Century Media
www.myspace.com/samadhimd
Added December 21, 2008
Samadhi hails from Maryland bringing a sometimes unusual mixture of metal music. According to their own self-definition, they combine 'the speed and aggression of modern thrash with the finesse of melodic Euro-metal' (whatever that is). The former elements are immediately distinguishable throughout with one listen. As for the latter, depending upon how the define both finesse and Euro-metal, this may be more difficult to identify.
Essentially, what you have on Incandescence is both deriviative and slightly novel American metalcore. It's deriviative because they do nothing different than their peers: thrashy, heavy riffs and little lead guitar work, death/dirty vocal screaming mixed with some obligatory clean vocals: same sh*t, different band. The dirty vocals are, as usual, so monotonous and predictable to become annoying after only two songs. This thread is found from beginning to end, but is mostly present from 'Ashes Of Yesterday' to the closer 'Catastrophe.' Generally, except for brief moments escaping metalcore and some zippy, but brief, fret work on several songs, you can ignore 60% of this album.
What's a bit more novel is the inclusion of some interesting and quirky synth work, some recognizable melody throughout, and some rather impressive, yet short, guitar solos. (This may be where their allusions to Euro-metal come in when they pursue more melodic heavy metal.) This motif comes at the beginning of the work beginning with 'Sea Of Agony' and ending with the title track. Of these, stick with 'Sea Of Agony,' Forever Never Lasts' and the quite impressive 'Abandon All Hope' for Samadhi's best and most creative work.

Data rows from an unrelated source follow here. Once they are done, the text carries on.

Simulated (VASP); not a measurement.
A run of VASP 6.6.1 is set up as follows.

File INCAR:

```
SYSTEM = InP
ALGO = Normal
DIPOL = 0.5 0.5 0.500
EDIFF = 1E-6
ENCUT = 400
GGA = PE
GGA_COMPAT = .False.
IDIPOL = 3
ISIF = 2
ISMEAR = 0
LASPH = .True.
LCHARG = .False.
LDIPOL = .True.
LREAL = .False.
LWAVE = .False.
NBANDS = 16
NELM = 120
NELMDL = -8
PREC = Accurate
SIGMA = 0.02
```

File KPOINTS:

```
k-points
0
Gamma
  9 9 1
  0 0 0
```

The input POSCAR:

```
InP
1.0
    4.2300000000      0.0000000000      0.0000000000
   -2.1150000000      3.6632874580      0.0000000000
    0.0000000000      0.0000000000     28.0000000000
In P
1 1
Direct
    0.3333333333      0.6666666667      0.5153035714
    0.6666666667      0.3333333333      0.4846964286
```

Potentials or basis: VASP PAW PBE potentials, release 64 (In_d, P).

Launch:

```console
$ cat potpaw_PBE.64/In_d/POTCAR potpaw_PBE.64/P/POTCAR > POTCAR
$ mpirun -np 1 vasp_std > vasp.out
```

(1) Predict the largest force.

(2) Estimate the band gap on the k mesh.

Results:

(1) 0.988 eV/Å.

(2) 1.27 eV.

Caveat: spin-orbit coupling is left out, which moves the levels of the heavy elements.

Samadhi is on the right road on 'Incandescence' when they leave the slough of metalcore monotony and pursue melodic heavy metal with clean vocals, true heavy metal fret work, and solid melodic song arrangements. Otherwise, Samadhi is just another run-of-the-mill American metalcore band with a few tricks up their sleeves.
- Craig Hartranft
Samadhi is on the right road on Incandescence when they leave the slough of metalcore monotony and pursue melodic heavy metal with clean vocals, true heavy metal fret work, and solid melodic song arrangements. Otherwise, Samadhi is just another run-of-the-mill American metalcore band with a few tricks up their sleeves.